THE Vice President, Mr John Dramani Mahama, has urged investors in the telecommunications industry to ensure fair and healthy competition to enable services to be extended to all consumers, irrespective of their geographical location.
He explained that the decision to introduce competition in the telecommunications sector was informed largely by the desire to give players in the sector the opportunity to initiate technical and commercial collaboration in order to share network and infrastructural facilities.
The Vice-President said this when he officially opened the new corporate head office for tiGo at Millicom House in Accra on Wednesday.
He noted that instead of the mobile telephone service providers sharing facilities such as masts to bring down cost of infrastructure and thereby reduce cost of services and products to the benefit of the consumer, the networks had entered into a ‘mast war’.
Mr Mahama said the networks were engaged in competition with one another to erect masts and the competition was so keen that in one area one could count as many as five masts competing, with one another with every mast having its own set of generators to power it.
In an environment where the competition was healthy, he said, one mast and one generator could have been adequate to serve the needs of all the competitors to reduce waste and cut costs.
Mr Mahama, therefore, stressed the need for the operators to collaborate on a higher scale to co-locate to bring the technological and economic benefit accruing from such collective efforts to themselves, as well as consumers.
He said each operator had its major area of technical strength which, when brought under the principle of co-location, could lift Ghana to a higher technological platform to enhance deployment of Information Communication Technology (ICT)
He said quality service was crucial in the telecommunications sector and, therefore, called on the National Communications Authority (NCA) to regulate the performance of key services offered by the operators by setting standards for quality of service.
The Vice-President said the standards must enjoin the operators to submit periodic reports of their service quality as determined by the NCA.
He said Ghana’s telecommunications policies would continue to be geared towards developing a world-class telecommunications network capable of providing high quality telecommunications services at competitive prices to the benefit of the consumer.
In this connection, he said the government believed that having a good telecommunications infrastructure was one of the critical factors that would drive the country’s economic development in this era of Next Generation Network and converged telecommunications markets.
Mr Mahama commended the management of tiGo for taking advantage of the creation of the enabling environment by the Government for private sector participation to enter the telecommunications market of Ghana as the first private telecommunications company to commence investment in the mobile market segment.
The Minister of Communications, Mr Haruna Iddrisu, assured investors in telecommunications that the government would not increase the number of operators in the mobile telephone sector to compromise the market.
He, however, reminded operators in the mobile telephone industry of government policy of encouraging the operators to have their scratch cards made locally.

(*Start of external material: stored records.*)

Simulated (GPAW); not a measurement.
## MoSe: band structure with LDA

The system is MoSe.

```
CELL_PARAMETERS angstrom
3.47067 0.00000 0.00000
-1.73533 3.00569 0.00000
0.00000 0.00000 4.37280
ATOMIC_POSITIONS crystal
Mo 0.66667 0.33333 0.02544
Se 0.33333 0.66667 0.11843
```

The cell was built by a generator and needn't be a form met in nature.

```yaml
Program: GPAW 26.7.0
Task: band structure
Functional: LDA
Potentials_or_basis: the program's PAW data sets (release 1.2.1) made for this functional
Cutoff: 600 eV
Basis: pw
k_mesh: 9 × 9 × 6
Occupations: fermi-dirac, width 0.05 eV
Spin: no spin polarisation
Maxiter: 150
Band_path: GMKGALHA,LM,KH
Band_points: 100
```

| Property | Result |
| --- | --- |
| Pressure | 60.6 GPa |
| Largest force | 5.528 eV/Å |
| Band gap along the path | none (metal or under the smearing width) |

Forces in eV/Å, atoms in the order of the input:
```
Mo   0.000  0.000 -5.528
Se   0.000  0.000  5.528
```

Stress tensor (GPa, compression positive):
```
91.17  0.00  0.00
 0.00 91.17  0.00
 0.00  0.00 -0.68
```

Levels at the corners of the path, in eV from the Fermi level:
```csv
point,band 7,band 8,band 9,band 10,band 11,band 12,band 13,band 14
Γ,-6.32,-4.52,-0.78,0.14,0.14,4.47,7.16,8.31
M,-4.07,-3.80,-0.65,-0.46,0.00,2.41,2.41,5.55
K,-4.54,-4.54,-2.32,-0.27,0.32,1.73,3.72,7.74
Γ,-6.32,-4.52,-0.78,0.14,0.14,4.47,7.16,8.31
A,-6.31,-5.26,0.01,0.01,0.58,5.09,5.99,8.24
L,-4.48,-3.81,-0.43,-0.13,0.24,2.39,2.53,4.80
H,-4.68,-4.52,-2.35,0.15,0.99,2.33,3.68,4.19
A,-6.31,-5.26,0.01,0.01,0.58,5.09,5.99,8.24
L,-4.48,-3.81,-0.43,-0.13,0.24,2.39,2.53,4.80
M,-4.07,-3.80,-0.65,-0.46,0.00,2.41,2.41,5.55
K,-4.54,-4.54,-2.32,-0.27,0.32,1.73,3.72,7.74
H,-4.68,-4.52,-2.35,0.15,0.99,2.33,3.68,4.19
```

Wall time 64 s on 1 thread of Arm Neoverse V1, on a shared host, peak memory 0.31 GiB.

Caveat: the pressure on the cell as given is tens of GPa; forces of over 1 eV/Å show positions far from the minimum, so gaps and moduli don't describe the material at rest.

Mr Mahama explained that the mobile telephone sector was an area that made use of a lot of foreign exchange of the country and having their scratch cards made locally would save foreign exchange and provide jobs for the local people.
The outgoing Chief Executive Officer of tiGo said the network would remain sophisticated but accessible saying that his outfit had re-invested its profits in the Ghanaian economy, adding that tiGo currently provided direct jobs to 450 people in the country and thousands of jobs indirectly through the sale of its products on the Ghanaian market.
Mr Christophe Soulet, the incoming Chief Executive Officer of tiGo, said since he visited the country 12 years ago, Ghana had undergone great transformation in infrastructural development.
Mr Soulet observed that Ghana was poised to lead the continent of Africa in the new ICT industry.